“Time is a Western concept”. It’s a critical line in Tobias Hindholm’s A Hijacking that acknowledges the growing sense of anxiety and tension in the air. Detailing a hostage situation where Somali pirates overtake a Danish liner, Hindholm probes the blue-collar plights of a cook on board the ship as well as the white collar negotiation tactics of the executives responsible for the vessel. Intercutting the two claustrophobic settings (treading ocean waters and in an office), Hindholm regularly includes timestamps into his frame. As days turn to weeks and then to months, the well-defined characterization of the film’s principles buckle under the weight of mounting stress. Strategic though never manipulative, A Hijacking is exemplifies taut efficiency as the sense of time is encapsulated in every action of its plotting. So rare is it to see a film so compact and well-designed, showing such clear grasp of time and the mounting strains of its characters.
The cook (Pilou Asbæk) is initially seen talking to his wife and daughter. Advising his family that he’ll be a couple days late coming home, Hindholm immediately, if not blatantly, introduces a palpable sense of urgency to his film. We’re then introduced to the cutthroat business practices of the liners CEO Peter (Søren Malling), displaying rigid authority and confidence that would serve to his detriment later in the picture. Hindholm positions these two characters within the schematic of his narrative like chess pieces. Throughout the opening of the film, prior to the actual entrapment of the ship’s crew, these two characters are defined by their cunning, strategy, and heart. It then becomes an endurance test for the two, who utilize their own skills to attempt to resolve the situation, both inside the ship and within the confines of the liner’s posh headquarters.

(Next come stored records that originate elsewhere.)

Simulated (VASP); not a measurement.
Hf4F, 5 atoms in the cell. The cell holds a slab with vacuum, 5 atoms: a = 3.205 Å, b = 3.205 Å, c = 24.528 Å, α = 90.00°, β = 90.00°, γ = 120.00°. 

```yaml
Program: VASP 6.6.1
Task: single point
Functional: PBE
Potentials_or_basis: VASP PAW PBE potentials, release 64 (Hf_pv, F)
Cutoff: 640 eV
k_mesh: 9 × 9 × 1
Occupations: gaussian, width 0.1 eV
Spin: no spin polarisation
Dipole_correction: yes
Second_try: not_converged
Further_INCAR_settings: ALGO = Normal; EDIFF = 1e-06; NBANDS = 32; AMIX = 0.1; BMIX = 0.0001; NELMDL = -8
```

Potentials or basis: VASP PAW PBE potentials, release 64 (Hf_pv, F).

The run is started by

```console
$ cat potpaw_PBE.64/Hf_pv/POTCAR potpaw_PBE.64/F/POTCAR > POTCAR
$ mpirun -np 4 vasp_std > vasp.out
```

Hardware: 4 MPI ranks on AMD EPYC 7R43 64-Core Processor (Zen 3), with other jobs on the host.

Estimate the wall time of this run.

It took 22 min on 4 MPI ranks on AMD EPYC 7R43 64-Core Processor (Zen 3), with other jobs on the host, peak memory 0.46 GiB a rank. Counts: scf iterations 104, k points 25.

What A Hijacking unfolds to is a procedural where tension is presented through subtle gestures. With the physiological damage taking its tolls on the crew and the strains of trying to negotiate terms with terrorists, Hindholm moves with economic efficiency. This is one of those films that never wastes a second, extracting suspense out of every hushed pause and slight glance. Perhaps something so exacting may come across as too cold to register emotionally, but even then the film’s true “twist” is a heart-wrenching realization of familial obligation and business ethics. The perpetual ticking clock that Hindholm deploys then becomes something larger, wherein the psychological tolls reverberate outside of the ocean liner and office. Formally immaculate and relentlessly fascinating, A Hijacking succeeds as a calculating piece of genre filmmaking that outlines a trajectory from the start and delivers with propulsive force.